Try to resist the temptation to hold on to a thought or chase it around your head endlessly until it becomes an obsessive loop holding you hostage.

Meditation also teaches you that you are not your thoughts and your thoughts don’t make you who you are. They simply accompany you on your life’s journey and only have power over you if you let them. Your task is to observe and witness, not interfere, suppress, judge, or block them from arising.

Training the mind to stay focused requires time, energy, and patience because more often than not, the untamed mind will lead us astray any chance it gets. It’s easily distracted, just like a young child might be by a noisy toy or cartoon characters on TV.

Your goal as a meditator is to become immune to distractions. The idea is to remain as present as possible to what you’re currently experiencing while not allowing the mind to drift into the past or future. This might look like your mind focusing on the inhalation and exhalation of air moving through your nostrils.
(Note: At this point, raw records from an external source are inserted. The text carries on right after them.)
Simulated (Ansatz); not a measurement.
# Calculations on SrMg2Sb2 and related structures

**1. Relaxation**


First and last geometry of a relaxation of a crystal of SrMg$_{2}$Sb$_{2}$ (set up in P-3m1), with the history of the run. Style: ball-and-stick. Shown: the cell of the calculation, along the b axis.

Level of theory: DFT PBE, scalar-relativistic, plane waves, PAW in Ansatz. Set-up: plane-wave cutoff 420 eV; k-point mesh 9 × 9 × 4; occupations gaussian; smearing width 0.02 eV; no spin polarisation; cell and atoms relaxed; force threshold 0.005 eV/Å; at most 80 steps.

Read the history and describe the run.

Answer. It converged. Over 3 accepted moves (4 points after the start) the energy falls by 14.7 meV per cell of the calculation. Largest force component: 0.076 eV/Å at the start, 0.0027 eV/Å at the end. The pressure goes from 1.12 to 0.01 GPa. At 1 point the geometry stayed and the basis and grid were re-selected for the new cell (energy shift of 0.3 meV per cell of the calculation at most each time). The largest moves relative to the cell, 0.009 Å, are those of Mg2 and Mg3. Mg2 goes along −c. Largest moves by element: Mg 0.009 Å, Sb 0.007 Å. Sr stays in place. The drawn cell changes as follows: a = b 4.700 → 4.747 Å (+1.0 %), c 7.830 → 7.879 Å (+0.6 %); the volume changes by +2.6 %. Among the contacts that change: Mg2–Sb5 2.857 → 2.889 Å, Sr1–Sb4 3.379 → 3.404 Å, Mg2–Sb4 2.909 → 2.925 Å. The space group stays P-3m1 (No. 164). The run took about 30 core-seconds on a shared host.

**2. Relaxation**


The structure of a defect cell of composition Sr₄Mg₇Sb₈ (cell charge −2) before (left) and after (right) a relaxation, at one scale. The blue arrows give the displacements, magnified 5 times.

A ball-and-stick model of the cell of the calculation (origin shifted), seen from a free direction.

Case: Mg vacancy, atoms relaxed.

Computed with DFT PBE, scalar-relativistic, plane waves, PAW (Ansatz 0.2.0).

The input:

The mind will eventually and inevitably protest at such tedium, which is when it will try to entertain you with past and future images and distractions. So every time the mind pulls you away from presence, you’ll pull it right back in. As many times as it takes.

One of the best ways we can stay present is by focusing on the breath because it is happening in real time. If the mind observes the air travelling through the nasal passages (its depth, its temperature, its volume), then it is remaining present to the experience of breathing.

So when you sit to meditate, if your phone rings, ignore it. If your partner calls out to you from the room next door, ignore that too. If your dog barks, let it. Whatever is occurring around you when you meditate forms part of your meditation. All the sounds within your environment remain, just like you remain unhindered by them. This is the perfect way to train the mind to remain focused no matter what’s occurring around you.

By training your mind in this way, you’ll no longer be at the mercy of every single experience that might want to distract you from your purpose. You’ll be steadfast in your commitment to remain focused and concentrated in achieving what you set your mind to.

My teacher always said that it’s easy to meditate in the quiet stillness of a cave on top of a deserted mountain surrounded by silence, but could you meditate in the same way if you sat in the middle of a busy city street with all the hustle and bustle around you? 

The idea here is that no matter what is occurring in the exterior world, you have the ability to quiet and still your inner world. To remain centered and calm internally when the world around you seems chaotic and uncertain is a skill worthy of superpower status.

If you observe where the nature of your stress and anxiety stem from, you’ll often find they’re linked to projecting the mind into a future that doesn’t exist or dwelling on a past that has been and gone. The yogic texts call this Duḥkha or suffering in Sanskrit and say the only happiness (sukha) we can truly know is in this very moment, the here and now.

As Cory Muscara says:

“The belief that there is some future moment more worth our presence than the one we’re currently in right now is why we miss our lives.”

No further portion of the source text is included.